Gagosian Art Advisory will be run by Laura Paulson, a global chairman of 20th-century art at Christie’s auction house until 2017 and a private art advisor since then. The company is to be based at Gagosian’s New York headquarters, with its own staff and database. It all sounds as though one operation is separate and distinct from the other, but not everyone is convinced.
Concerns About Self-Dealing, Double-Dipping
“Auction houses and galleries all like to claim that a wall exists between art advisory and gallery operations, but that wall tends to be very porous,” said New York City independent art advisor Todd Levin. A gallery that also offers advisory services offers collectors “convenience, one-stop shopping,” he said, noting that “serious collectors aren’t just looking for convenience. They are looking for unbiased and objective advice from someone who is working in their fiduciary interest.” Levin is a long-standing member of the Association of Professional Art Advisors (A.P.A.A.), which requires that its members “may not maintain inventory for sale, accept artwork on consignment or act as private dealers in any transaction.” That requirement protects advisory clients, according to Manhattan-based art advisor and A.P.A.A. member Megan Fox Kelly. Because gallery owners “represent inventory they own or that is on consignment to them,” she explains, “their first responsibility is to their inventory and to their consignors.”
Daniel Weiner, a partner in the law firm Hughes Hubbard who regularly works with art collectors, noted that potential conflicts of interest of a gallery owner acting as an art advisor “are there for all to see,” but added that many collectors will take the risk anyway, because “you want people in the business who know where everything is and how to get it.” Independent art advisors may have ethics on their side but not the goods.
Kokhba claimed that a gallery owner acting as an art advisor isn’t necessarily “problematic, but there needs to be proper disclosure and transparency, which benefits all involved.”
For example, he said, one gallery owner may have private arrangements with other gallery owners in which they will be paid a fee when a client is referred to them, creating the situation in which the gallery owner/advisor will be paid for the same art purchase by both the client and another dealer. “If an advisor is going to get paid by multiple parties in a transaction, that needs to be disclosed.” That same gallery owner/advisor may not have the same arrangement with another dealer of similar or even better artworks, which potentially could lead the client to be steered away by the advisor from a sale with that dealer. A gallery owner/advisor looking out for his or her own interests rather than that of the client may “limit what the client is told and what options the client has.”
Another potential problem, Kokhba said, is the gallery owner/advisor steering a client toward artworks that the advisor already has in inventory, perhaps owned by the gallery or on consignment. “You want it disclosed that the advisor is looking at his own inventory.”
Get It in Writing
Weiner noted that he has drafted agreements between A.P.A.A. members and collectors, and not between collectors and gallery owners acting as advisors, but he recommended some “short agreement” when working with a dealer in an advisory capacity. “Certainly, you want to have in writing that the dealer won’t take any money [for purchases you make] from anyone but you.”

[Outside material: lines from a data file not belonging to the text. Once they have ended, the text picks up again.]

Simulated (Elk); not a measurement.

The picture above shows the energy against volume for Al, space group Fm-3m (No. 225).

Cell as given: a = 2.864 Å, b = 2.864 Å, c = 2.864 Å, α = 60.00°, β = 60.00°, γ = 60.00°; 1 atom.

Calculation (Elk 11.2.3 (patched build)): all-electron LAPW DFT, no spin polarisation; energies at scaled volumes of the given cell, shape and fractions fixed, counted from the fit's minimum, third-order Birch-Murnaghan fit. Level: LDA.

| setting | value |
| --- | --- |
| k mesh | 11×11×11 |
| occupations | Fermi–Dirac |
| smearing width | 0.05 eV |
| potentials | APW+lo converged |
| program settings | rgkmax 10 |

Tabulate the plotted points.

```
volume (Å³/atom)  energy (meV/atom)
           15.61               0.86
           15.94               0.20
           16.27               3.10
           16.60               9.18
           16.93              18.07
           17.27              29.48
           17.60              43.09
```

The art trade is a relationship business, as collectors look to experts to guide them in making long-term investments in uncertain markets. However, according to New York City art lawyer Judd Grossman, “we have seen cases where a collector and a dealer may have a longstanding relationship and the collector starts looking to the dealer for advice and guidance, losing sight of the fact” that the dealer’s role is not “to protect the collector’s interests.” Rather, the dealer’s first priority is to sell the work. He added that “we saw that dynamic a few years ago in a lawsuit against Gagosian by entities controlled by his longtime friend and client Ron Perelman.” In that case, an appellate court rejected the argument that there was a fiduciary relationship between the parties.
The Upside
However, Grossman noted that it is “possible that separating the advisory functions from the sales, as Gagosian is apparently doing, might, if done well, give collectors more clarity as to what they can and cannot expect from their dealer or advisor in a given situation. That, in turn, can help collectors, who need to understand the extent to which they can (or cannot) rely on the dealer to provide information or opinions and, conversely, the extent to which they need to undertake their own diligence in advance of a transaction.”
There may be no moral to the story, but there is certainly a trend: Whereas, in the past, players in the art trade had distinct roles, increasingly individuals and companies are trying to be more full-service. A growing number of auction houses now emphasize private sales, cutting into the realm of galleries, while gallery owners sometimes hold auctions and dispense advice on good purchases, entering the world of private art advising. Art advising, too, has expanded in recent years to include what is called “collection management,” such as appraising, curating, installing, buying and selling, arranging for insurance and even estate management. “Sometimes, I find myself talking with a client’s financial advisor about how much of their assets should be invested in art,” said Megan Fox Kelly. “I’m asked to do things now that I never did just a few years ago.”
Update: Gagosian Gallery responded to Observer’s request for comment after this piece went to print. A Gagosian Art Advisory spokesman said, “There is no conflict of interest. With the track record of integrity and transparency that Ms. Paulson brings to the business, Gagosian Art Advisory will always act in the best interest of its clients. Gagosian Art Advisory operates entirely independent of Gagosian Gallery by maintaining separate managers, employees, offices, databases and operating systems.”